In his liner notes for the reissue of A New Morning, Brett Anderson is pretty candid, voicing his opinion that it's the Suede record that probably should never have seen daylight. His tone is a far cry from the proud-Dad nostalgia that accompanied the earlier reissues, and it's probably fair to say that he echoes the thoughts of a fair majority of Suede die-hards and casuals alike. But the album did get made, and the band aren't attempting to deny it, so given the wave of goodwill that has inevitably accompanied Suede's reunion, we're unlikely to ever get a better chance to attempt to re-evaluate A New Morning's place in their history.
Given Brett's apparent antipathy towards the album, it's reassuring that he seems to have at least treated its reissue with the same care and respect as the rest of the deluxe versions of the previous four Suede records. For right or for wrong, A New Morning's reissue, complete with b-sides, demos and a DVD of videos, live performances and interviews provides just as comprehensive an overview of the final phase of the band's recording career as Suede did of their early days, or as Dog Man Star did of their dark, drug-hazed period.

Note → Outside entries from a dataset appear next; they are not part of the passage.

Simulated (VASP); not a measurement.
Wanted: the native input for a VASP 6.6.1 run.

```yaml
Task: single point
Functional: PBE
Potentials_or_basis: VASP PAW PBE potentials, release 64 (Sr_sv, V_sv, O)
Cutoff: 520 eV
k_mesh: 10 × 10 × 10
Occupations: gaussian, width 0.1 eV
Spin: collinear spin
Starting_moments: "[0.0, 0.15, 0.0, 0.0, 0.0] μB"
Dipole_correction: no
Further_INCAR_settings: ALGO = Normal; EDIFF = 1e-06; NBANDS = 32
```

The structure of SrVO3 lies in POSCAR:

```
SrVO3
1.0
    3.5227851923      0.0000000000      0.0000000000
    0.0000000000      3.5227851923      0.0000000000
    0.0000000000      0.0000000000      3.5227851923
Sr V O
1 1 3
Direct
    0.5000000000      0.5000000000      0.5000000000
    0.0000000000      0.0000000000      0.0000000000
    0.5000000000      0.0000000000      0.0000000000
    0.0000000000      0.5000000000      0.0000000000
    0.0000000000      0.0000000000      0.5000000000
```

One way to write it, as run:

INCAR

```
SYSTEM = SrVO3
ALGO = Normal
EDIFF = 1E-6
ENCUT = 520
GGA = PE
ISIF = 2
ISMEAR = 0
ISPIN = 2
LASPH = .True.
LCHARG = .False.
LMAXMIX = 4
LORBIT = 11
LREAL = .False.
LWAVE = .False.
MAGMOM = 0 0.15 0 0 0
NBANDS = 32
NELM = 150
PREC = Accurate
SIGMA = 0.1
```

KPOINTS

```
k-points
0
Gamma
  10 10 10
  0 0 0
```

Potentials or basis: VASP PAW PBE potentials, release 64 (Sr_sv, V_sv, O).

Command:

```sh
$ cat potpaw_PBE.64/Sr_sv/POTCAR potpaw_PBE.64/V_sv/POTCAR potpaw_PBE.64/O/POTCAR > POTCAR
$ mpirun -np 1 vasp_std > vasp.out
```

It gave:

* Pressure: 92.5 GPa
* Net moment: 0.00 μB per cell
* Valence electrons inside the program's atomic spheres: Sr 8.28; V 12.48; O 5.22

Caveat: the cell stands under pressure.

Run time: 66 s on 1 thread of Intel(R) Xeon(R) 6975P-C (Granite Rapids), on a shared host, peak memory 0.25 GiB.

As you'd expect then, it's a bumpy ride. The remastering job done on the album proper is pretty minimal, to nobody's surprise given that the thing was only released in 2002, and, well, the production was never really the issue with it. The main problem with it, and there's no escaping or dressing up this fact, is that it is nowhere near as good an album as any of its forebears. Suede was the glam, sleazy statement of intent, Dog Man Star had that wonderful dark bravado, Coming Up was one of the Nineties best pop records; hell, even Head Music was admirable enough in its attempts to break new ground. A New Morning, however, had none of those USPs, it was simply an exercise in treading water from a band who at this point apparently seemed depressingly resigned to their best work being behind them.
The one saving grace of the reissue, if you're willing to look hard enough for it, is that it least gives Suede fans solace that if the band had retained a little focus, the A New Morning had the potential to be a much better album, thus dispelling that nagging fear that Suede were entirely dead as a creative force at this point. It's the demos on the end of the first disc which provide the main glimmers of hope in this regard, particularly the early versions of 'Simon', 'Lost in TV' and 'Untitled'. These, and, perhaps to a lesser extent, the demo of 'When the Rain Falls', offer a tantalising glimpse of what might have happened if the band had chosen to follow up their 'experimental' album with their 'stripped-down' album. Had they opted to take this path, and not copped out with forced as fuck Suede-by-numbers stuff like 'Obsessions', 'One Hit to the Body', or the bloated, stodgy faux-swagger of 'Beautiful Loser', then maybe, just maybe, the memory of A New Morning wouldn't give Suede fans cause to shuffle embarassedly in their seats.
For the most part, the b-sides don't give us too much comfort either. 'Instant Sunshine' sounds unnervingly like Little Kix era-Mansun, and, apart from the understated elegance of 'Rainy Day Girls', that's about the best of the bunch. Meanwhile, 'One Love' and 'Hard Candy' are absolutely diabolical sub-Coming Up pop non-entities and 'Cheap' loses the intangible, intriguing darkness of the demo on disc one, collapsing instead under the weight of its terrible lyrics. 'Campfire Song', at least, while far from an essential moment in the band's history, represents a vaguely interesting attempt to depart from what the core of Suede. A bit more of this spirit might well have salvaged something from the album.
So, clearly the reissued version of A New Morning isn't going to wildly change the world's perceptions of the record. It's a tarted up version of a seriously weak piece of work, and if you're ever planning to spend a weekend sat listening to these reissues chronologically, then you might well be left with the false impression that Suede are/were a poor band. That said though, it does at least remind us that one of Suede's biggest strengths is their humanity and their honesty. Like Manic Street Preachers before them, they're fully aware that they have fucked up at various points along the journey, and by presenting us so brazenly with a comprehensive package of what they know is their worst music, they're reminding us of just what a ballsy, spectacular bunch of freaks they have been since day one. It's just a shame that this boldness didn't extend to the recordings contained here.